Many on the right will not entertain the distinction. Climate change is neither something to combat incrementally nor something to be viewed as a major challenge to human existence. The conservative (and flame-throwing) Heartland Institute recently went as far as comparing belief in climate change to terrorism. The more intellectual, libertarian approach is to view climate change as a possible challenge, but to resist alarmism. In fact, many libertarians see environmentalists as paranoid. Yet these same thinkers believe that technological solutions will mitigate any possible threats.

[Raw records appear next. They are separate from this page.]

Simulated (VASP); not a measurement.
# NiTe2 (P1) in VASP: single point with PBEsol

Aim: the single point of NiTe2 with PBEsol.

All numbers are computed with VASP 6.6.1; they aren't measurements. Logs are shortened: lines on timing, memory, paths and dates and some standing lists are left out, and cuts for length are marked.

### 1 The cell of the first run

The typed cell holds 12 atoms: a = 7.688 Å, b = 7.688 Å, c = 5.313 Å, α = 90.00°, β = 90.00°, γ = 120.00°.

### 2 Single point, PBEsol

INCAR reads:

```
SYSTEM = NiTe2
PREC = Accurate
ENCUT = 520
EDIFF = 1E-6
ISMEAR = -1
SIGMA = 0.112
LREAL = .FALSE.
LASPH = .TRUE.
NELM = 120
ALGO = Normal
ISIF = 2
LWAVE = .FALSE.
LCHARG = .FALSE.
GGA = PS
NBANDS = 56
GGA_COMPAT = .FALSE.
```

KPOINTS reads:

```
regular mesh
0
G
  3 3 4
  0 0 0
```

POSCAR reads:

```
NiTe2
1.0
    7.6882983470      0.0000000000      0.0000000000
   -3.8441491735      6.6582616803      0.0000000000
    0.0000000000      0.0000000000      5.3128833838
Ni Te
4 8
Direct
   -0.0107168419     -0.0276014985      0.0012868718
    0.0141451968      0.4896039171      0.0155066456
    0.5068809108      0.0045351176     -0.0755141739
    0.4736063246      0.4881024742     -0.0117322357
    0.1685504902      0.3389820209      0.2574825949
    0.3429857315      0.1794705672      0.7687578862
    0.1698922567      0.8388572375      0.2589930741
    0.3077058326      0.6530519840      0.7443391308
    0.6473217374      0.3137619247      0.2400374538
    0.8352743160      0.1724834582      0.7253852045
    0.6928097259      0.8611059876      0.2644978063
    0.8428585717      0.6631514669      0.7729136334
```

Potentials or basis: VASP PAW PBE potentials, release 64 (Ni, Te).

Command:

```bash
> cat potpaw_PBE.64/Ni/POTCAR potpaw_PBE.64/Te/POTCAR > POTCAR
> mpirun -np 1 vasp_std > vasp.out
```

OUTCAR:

Physicist and computer scientist David Deutsch, in a similar vein, writes in his book, The Beginning of Infinity, that climate alarmists (he fingers Paul Ehrlich as one) warned about massive imminent climate change in the '70s that would decimate agriculture and leave us in a post-apocalyptic wasteland. He recalls attending a lecture by Ehrlich and writes, "I do not know about the others, but I can remember when I stopped worrying. ... Once I realized Ehrlich's prophecies amounted to saying, 'If we stop solving problems, we are doomed,' I no longer found them shocking, for how could it be otherwise?" Deutsch's theory is that we fall into a trap when viewing the planet as Spaceship Earth, a biosphere we evolved to adapt to and live sustainably on. He sees societies that try to live sustainably as becoming static societies where new ideas and ways of living are not encouraged.

Others view climate change as requiring us to change how we use energy, but in cool-headed ways. If solutions are needed, thinkers like economist Ed Dolan say, they should be market-based: "The proper policy approach is clear: First set energy prices as a realistic level that reflects all costs, including pollution, climate change, and national security, as well as drilling and delivery."

And still, there are others who are the most concerned about climate change, such as climate scientists, who justifiably preach doom. The possibility of unforeseen flips, or tipping points, could cause seemingly isolated climate threats to compound with other threats and produce warming much faster than expected. Fred Guterl reports how the melting of Greenland's ice sheets could affect the jet stream and throw Europe into another ice age. Similarly, deforestation in the Amazon could effect the El Niño-La Niña cycle, which could reinforce problems with monsoons in India and Africa.

Then there are ticking time bombs that climatologists know about but those further afield might not consider in their more relaxed approach to climate change. The New York Times reported that temperatures in the Arctic are becoming so unstable that the great store of carbon locked in the permafrost -- double the carbon in the atmosphere already -- is becoming a legitimate area of concern.

If there is a trend in the amount of worry about climate change, it is that those most aware of the economic and environmental data tend to press the most for large-scale action and those on the outside looking in advocate for a slow-go approach or wonder what all the fuss is about. I personally trust the scientists more than the pundits and those from other fields. The question is how can the public, which is concerned enough about carbon dioxide to want something to be done about it, match their so-far-mild concern with the serious threat we face and convince corporations and governments to act? We should be worried. As Soren Kierkegaard wrote, "Whoever has learned to be anxious in the right way has learned the ultimate." A little anxiety could motivate many people to press for action.